Text size. Your default is probably ok for most but there could be a problem for those who want to use a larger text size. IE won't allow text to resize due to absolute (px) instead of relative font sizing in the CSS.
Column alignment. You could line up the div tops by using absolute positioning. You could also put those div's in a content div container underneath the navigation block much like using nested tables. Mozilla won't line up the top of the column div's for me due to placing an Adblock tab on the left side of your flash nav object. If the column div's were both within a div container they would shift together.
Minor tweaks. I'm just being picky cause you asked. ;)
Overall, nice site. They'll be pleased. :)
renegade600
March 23rd, 2005, 11:56 AM
You site needs alot of work. In additon to the previous comments about alignment (which is currently terrible), I am not sure but you may need to check into being Section 508 Compliant if you receive any money whatsoever from state or local government for the museums.
Also the background image needs to be lighter. It is very distracting.
It could be a good site when you get the bugs out.
jamie.heaney
March 24th, 2005, 12:22 AM
thanks for the replies so far.
One big question I have is about relative text sizes. I've seen 'em' suggested and was wondering what you all do?
The museum is not publicly funded in any way, though the manager is double checking with the board to make sure there are no private foundations linked to state money. But just the same, we've been talking about the best way to attach a plain html site just for compatibilities sake... not exactly what I wanted since this is pretty much volunteer work.

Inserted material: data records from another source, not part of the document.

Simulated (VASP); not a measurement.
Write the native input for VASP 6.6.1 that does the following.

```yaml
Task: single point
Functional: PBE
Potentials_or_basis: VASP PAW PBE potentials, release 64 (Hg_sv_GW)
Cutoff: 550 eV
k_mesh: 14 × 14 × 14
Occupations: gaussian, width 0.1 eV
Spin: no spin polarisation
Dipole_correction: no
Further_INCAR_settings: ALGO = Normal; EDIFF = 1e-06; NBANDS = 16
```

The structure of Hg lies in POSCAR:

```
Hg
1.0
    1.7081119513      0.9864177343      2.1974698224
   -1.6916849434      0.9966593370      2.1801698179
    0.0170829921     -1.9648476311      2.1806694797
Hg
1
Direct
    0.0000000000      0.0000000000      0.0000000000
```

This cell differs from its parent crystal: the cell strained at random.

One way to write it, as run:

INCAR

The alt text, yes, i knew it wasn't showing etc in mozilla... just a little joke on my part, but I completely forgot about the title tag, thanks.
I've been messing about with the 'container' div thing. It would be nice to get rid of those layers of divs around every object. Originally, i was chasing my tail making that thing fit a 6x6inch browser (for as crappy as it may be, notice how I figured out a way to get all those columns to fold ok...lol) without a horizontal scroll appear, for small screens... finally convinced my friend that this was killing me and people with browsers set that small would be used to a horizontal scroll.
And thanks for noticing the background renegade, i agree to no end, but, too many people kept telling me to darken it... it was such a lovely watermark at first... you should have seen that black beautymark before i carved it up and dropshadowed it...:dizzy: yea, seems I'm learning alot about the webdesign vs client struggle.
thanks again for all the replies, I'm a total noob, so I'm surprised noone was more brutal. such a nice bunch a guys. :wave:
rockboy
March 24th, 2005, 01:36 AM
Relative font sizes...
http://www.w3schools.com/css/css_font.asp
If you specify the body font-size then the rest of the tags/classes can scale from that. I usually use something like small or medium for the body font-size then scale the other tags:
H1 {font-size:150%;}
H2 {font-size:130%;}
.tinytext {font-size:xx-small;}
etc.
Font-family...
I noticed you had used Palatino as your primary font (p tag in the CSS) but I don't have that font so I saw Times New Roman as the serif default. Palatino might differ enough from Times that what others see is not going to reflect what you see. You should specify a more common font so "everyone" can see the site the way you build it. At least specify some more common alternates so you can control it more.
Containers and scrolling...
If it's easy then I make it work for everything but I don't worry about anything less than 800x600.
Navigation...
You could add a simple text navigation at the bottom of the page like on this page (scroll way down). The flash will probably work for most but at least there will be something for everyone.
thanks again for all the replies, I'm a total noob, so I'm surprised noone was more brutal. such a nice bunch a guys.We save the brutality for those who think they already know everything. But don't. :rotflmao:
jamie.heaney
March 25th, 2005, 07:48 PM
thanks rockboy.
using percentages seems so obvious now. i don't know how i didn't bump into that before somewhere.